As the future members of the class of 2012 descend on campus this week, they will have endless concerns — how to locate Commons, which classes to attend, where to find the most crowded Bulldog Days party. But, despite worry expressed by students and administrators throughout the week, the now-infamous art project of Aliza Shvarts ’08 is not one of them.
Outside Commons on Monday evening, many prospective students and their parents said they were aware of Shvarts’ senior art project, which has grabbed national headlines and proliferated over the Internet during the past week. But while most of the 20 students and parents interviewed expressed disgust with the project — which Shvarts claims included nine months of repeated artificial inseminations followed by self-induced miscarriages — all said, perhaps unexpectedly, that it had not changed their impressions of the University or affected their matriculation decisions.
“I haven’t made any connections between a student’s view of what is okay and what the University believes in,” said Daniel Ribas of Tujunga, Calif. Still, Ribas said he is still trying to figure out how to approach the project: “I know that art shouldn’t really have boundaries, but there’s definitely a line that shouldn’t be crossed.”
Although some students demonstrated a thorough knowledge of the controversy, most of those interviewed said they had only a hazy idea of what had occurred — unsurprising, since the details of the story are still the subject of debate between Shvarts and the University.
Shvarts has so far stood by her project as described earlier last week in a news release. The University, on the other hand, has claimed Shvarts had privately denied actually committing the acts in question and dismissed it as a hoax that amounted to nothing more than “performance art.”
Over the weekend, the University intensified its criticism of the project and said it has disciplined two faculty members for their role in approving it. That the University has taken steps to address the controversy was reassuring to Hoddy Mahon, mother of Maria Mahon of Basking Ridge, N.J.
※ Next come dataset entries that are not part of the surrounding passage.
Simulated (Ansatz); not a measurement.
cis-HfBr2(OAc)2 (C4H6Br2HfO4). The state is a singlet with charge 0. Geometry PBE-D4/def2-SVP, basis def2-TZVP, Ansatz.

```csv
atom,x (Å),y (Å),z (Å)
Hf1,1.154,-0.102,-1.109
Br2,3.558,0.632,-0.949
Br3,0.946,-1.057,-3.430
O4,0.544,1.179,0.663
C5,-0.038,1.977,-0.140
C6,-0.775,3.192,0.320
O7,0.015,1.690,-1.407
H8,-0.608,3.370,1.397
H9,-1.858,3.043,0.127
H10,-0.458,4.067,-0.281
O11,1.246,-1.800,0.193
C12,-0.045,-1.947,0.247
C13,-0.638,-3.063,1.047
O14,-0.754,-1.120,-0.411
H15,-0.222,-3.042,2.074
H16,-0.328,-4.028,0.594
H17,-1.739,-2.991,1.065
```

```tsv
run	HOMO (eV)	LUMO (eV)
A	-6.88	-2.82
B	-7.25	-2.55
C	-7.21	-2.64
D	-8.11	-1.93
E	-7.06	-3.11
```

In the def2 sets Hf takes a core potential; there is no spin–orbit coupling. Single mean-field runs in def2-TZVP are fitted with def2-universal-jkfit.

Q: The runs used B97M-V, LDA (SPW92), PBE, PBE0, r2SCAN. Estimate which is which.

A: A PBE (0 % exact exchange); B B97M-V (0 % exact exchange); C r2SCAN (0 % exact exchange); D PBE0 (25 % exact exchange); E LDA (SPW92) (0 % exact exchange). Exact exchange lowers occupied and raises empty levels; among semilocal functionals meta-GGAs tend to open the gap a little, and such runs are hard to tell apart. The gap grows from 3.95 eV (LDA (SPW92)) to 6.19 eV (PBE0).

“The University took action, which says something,” said Mahon, who had not previously heard about the story. “You can’t catch all the crazy people who are coming here.”
Some said they were heartened to hear that academic controversy is alive and well at Yale.
“I don’t see anything wrong with it,” said Marina Mainescu, from Hillsdale, N.J., adding that she is “extremely liberal.”
“I think I would like to be among people who are interesting, even if it’s to an extreme extent,” she continued.
And some prospective students went even further, embracing Shvarts’ project.
Rachel Kauder, for example, said she considers it “pretty small” of Yale to be considering shutting down Shvarts’ exhibit. The controversy the project has generated is the point — and the beauty — of art, she said.
Although many of the parents interviewed at Yale yesterday did not condemn Shvarts’ project, some back at home may be less than thrilled.
Although Lawrence Lim of Milwaukee, Wis. said news of the project will not affect his decision to attend Yale, his parents might not feel the same way.
“They would think it’s appalling,” he said
In fact, Dean of Admissions Jeff Brenzel said he could not anticipate how the incident may affect the attitudes toward Yale held by admitted students, who must notify the University of their matriculation decisions by May 1.
The incident, he said, has not generated much buzz at the admissions office.
“So far I have not received any inquiries from admitted students or their parents,” he wrote in an e-mail. “I simply do not know the extent to which they may be aware of the project or may be affected by it going forward.”
The timing of the uproar over Shvarts’ art project calls to mind Bulldog Days 2006, which took place shortly after The New York Times Magazine sparked controversy with an article about the admission of former Taliban diplomat Rahmatullah Hashemi.
A Yale official said last week that the Shvarts incident has drawn more press inquiries to the University than any event since the Hashemi episode.
Brenzel declined to comment on a historical parallel between the Hashemi and Shvarts controversies but noted that the Hashemi incident did not appear to affect that year’s matriculation decisions.
“All we can report is that none of the students who returned the card declining Yale’s offer gave the Hashemi matter as a reason,” he wrote.
While awareness of the Shvarts art project seems high among students and parents, virtually none of those interviewed said they had heard about Akash Maharaj, who was removed from the University last summer and arrested last September for forging his application to Yale and stealing financial-aid money.
When the News published an article unveiling Maharaj’s tale two weeks ago, the national media swooped on the story and it appeared in dozens of outlets, including The New York Times and the Hartford Courant.
According to future member of the class of 2012 Blake Zwerling of Portland, Ore. — one of the few who had seen the story — Maharaj deserves credit for being able to beat an admissions system that has spun out of control.
“I think it might actually be a good thing,” Zwerling said. “It might make people take themselves a little less seriously.”
Administrators are standing by their decision to prevent Shvarts’s project from being displayed alongside the other senior art projects today, as she did not deny that she had self-inseminated and miscarried. But it is still uncertain whether her installation will ever be displayed at the University.